Updated: Feb 28
The Rolex Milgauss has been around since 1954 and has made quite the impression on the markets. Specifically designed for the men and women working in power plants and research laboratories, it was designed to withstand highly magnetic environments due to its resistance of a magnetic flux density of up to 1,000 gauss. This meant the accuracy of the Rolex Milgauss would not be affected by strong electromagnetic fields, unlike other watches on the market.
The secret to the magnetic resistance of the Milgauss lies within the features of the wristwatch. This one of a kind Rolex model was powered by a special movement which contained anti-magnetic alloys and was encased with an iron shield known as the Faraday Cage as well as the Faraday Shield. This unique feature provided protection against outside static electrical fields, therefore ensuring the watch would continue to be precise even in extreme electromagnetic conditions.

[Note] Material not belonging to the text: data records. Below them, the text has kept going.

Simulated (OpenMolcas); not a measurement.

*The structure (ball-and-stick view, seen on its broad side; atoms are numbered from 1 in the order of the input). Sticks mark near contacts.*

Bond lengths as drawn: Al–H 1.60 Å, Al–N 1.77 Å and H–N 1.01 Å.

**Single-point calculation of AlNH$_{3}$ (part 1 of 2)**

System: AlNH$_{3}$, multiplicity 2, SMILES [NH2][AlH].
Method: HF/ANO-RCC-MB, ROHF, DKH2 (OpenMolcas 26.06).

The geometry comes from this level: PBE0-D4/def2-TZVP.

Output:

Despite the instant popularity the Rolex Milgauss received, only two models have been made over the years. The first was Model 6541, which featured an over-sized case, bezel, and dial similar to the Rolex Submariner. Included with this model were beautiful leaf-shaped hands, a twinlock crown, a riveted construction Oyster bracelet, and a caliber 1065M movement.
The second model of the Rolex Milgauss was Model 1019. It differed from Model 6541 due to its plain, smooth-finished bezel and the engraving of the name “Milgauss” under the numeral 12 rather than above the numeral 6. It shared some of the same features as its predecessor as well.
As time passed by, several changes took place. The most common of these changes affected the hands of the Rolex Milgauss. Mercedes style hands with lightning bolt seconds replaced the early leaf-shaped hands, and stick-shaped hands replaced the Mercedes style ones. In fact, the stick-shaped hands were used until Rolex discontinued the Milgauss in 1987 and then restarted the production of the magnificent timepiece in 2007.
With the continued production in 2007 came new changes to the Rolex Milgauss, including a self-winding feature and water resistance at a depth of 330 feet. It also became available in steel with the option to choose between a black and a white dial. It also came with a beautiful Oysterlock bracelet featuring easy links. Although the occasional Milgauss model may have an alluring green sapphire crystal, most of the models come with no jewels or crystals but rather a simple and beautifully polished bezel, adding to the charm that attracted consumers and collectors worldwide.